Motel Stories

The Debate Society's latest play, The Eaten Heart, is based on Giovanni Boccaccio's The Decameron, in which people fleeing the Black Death tell each other stories. It's sort of like Chaucer's Canterbury Tales, except Boccaccio's storytellers breeze through 100 stories in just 10 days. With Eaten Heart, Hannah Bos and Paul Thureen have conceived a more contemporary Decameron, set in the 1970s, where multiple characters intermingle in and around a highway motel. The two playwrights have taken Boccaccio's initial idea and converted it into a "shared lucid dream" that functions with its own bizarre logic. Bos and Thureen also play all the characters—among them, a magician who unintentionally shorts out a renaissance festival employee's TV, a man in special "invisibility underpants" who stalks the halls for women, and a jealous husband who checks into the room next to his wife and her lover. Even when the story lines don't cross, we often see two stories staged simultaneously in separate rooms.

Most of these stories offer plots with a fulfilling setup, development, and payoff. In the scene where Bos plays a traveling radio minister's wife, for instance, we are cleverly shown that she is unhappy with her husband and her perpetual life on the road. That way, when a short-shorts-wearing pizza guy (Thureen) shows up to deliver her lunch and then decides to go for a swim, we understand why he would make an impression on her, and why she would be willing to go to such bizarre lengths—like ordering a second pizza—to spend more time with him.

In other cases, however, the story lines are not as satisfying. The story of a girl who seems to be in love with a potted plant ends shockingly, but it's for shock value only.

Director Oliver Butler clearly had numerous challenges in mounting this script: two actors playing 15 roles, multiple stories that are not directly connected to each other, and a motel that must double for a lounge club and then triple for a family's dining room. But Butler's expert staging ties all these separate actions and locales together. At the climax of one story line, a motel room's bed is covered in dirt and then abandoned. In the next scene, the maid removes the soiled linens while she talks to the motel repairman. Ultimately, the bed is moved and becomes a dining room table at the end of the play. You can see Butler's skill at work in these stage transformations and neat transitions, which denote both the passage of time and a change of space.

Butler also wisely chose talented designers whose work nicely supplements the energy and complexity of his staging. Amanda Rehbein's scenic design is versatile and meticulous, with the stage consisting of one full "motel room" and two "half-rooms." The rooms are more or less the same with only small, believable differences, but the concept allows Bos, Thureen, and Butler to create some believable illusions, like having one character interact with another "invisible" character who is in the room's unseen half.

Mike Riggs's admirable lighting design is particularly supportive of the script's more dramatic and quirky elements, like a very realistic lightning storm halfway through the play that knocks out the motel's power, or an overhead spotlight that comes up when Bos is playing a lounge singer, indicating a change in both mood and scenery.

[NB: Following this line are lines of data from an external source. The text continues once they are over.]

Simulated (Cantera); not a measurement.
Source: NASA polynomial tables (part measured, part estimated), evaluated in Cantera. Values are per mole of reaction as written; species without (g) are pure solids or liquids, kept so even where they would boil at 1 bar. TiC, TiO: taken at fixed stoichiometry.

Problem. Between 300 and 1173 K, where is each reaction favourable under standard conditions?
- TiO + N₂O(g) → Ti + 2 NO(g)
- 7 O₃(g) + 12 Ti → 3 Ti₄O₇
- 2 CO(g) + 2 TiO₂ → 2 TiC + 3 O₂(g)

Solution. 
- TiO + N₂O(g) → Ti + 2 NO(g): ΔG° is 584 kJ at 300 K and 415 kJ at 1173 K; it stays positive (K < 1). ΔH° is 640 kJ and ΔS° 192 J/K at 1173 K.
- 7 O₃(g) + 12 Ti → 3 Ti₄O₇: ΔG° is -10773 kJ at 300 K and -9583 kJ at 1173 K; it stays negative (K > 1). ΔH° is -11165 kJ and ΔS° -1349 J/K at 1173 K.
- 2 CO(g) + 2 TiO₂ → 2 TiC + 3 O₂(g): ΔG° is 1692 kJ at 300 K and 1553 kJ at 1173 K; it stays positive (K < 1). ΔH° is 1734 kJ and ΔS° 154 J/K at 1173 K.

Costume designer Sydney Maresca and sound designer Nathan Leigh deserve commendation as well. With only two performers, Maresca's costumes are crucial in making the characters immediately distinguishable from each other. Thureen's magic bikini briefs, in particular, are hysterical and perfect. Maresca also uses wigs to distinguish the characters: even when Bos is out of her Renaissance-fair outfit, we recognize the character by the large braid in her hair. Leigh's vivid sound design completes the production, with peppy background music on the radio, fake period commercials on the TV, and the sounds of distant characters swimming in the motel's pool.

Bos and Thureen's performances are wide-ranging and always entertaining. In the pizza guy scene, they show they can be goofy yet genuine, and the result is very sweet. In a final scene at a dinner table, they play their characters' humdrum marriage completely naturally. At first, their understatement seems comical and baffling—we wonder how long we can watch these two make superficial small talk over their meal. But as the scene progresses and we learn the truth behind this quiet little dinner, amusement turns to horror. Given the revelation at the end, Bos and Thureen's subdued performance here is chilling.

Although The Eaten Heart is a well-acted play of significant depth, it is the surface aesthetics—the slick staging and the flawless production design—that elevate it above other Off Off Broadway productions. This is the second play, after last year's mesmerizing Snow Hen, in the Debate Society's trilogy based on literature about the Black Death. After two splendid productions of fascinating new plays, I'm eager to see what this company comes up with next.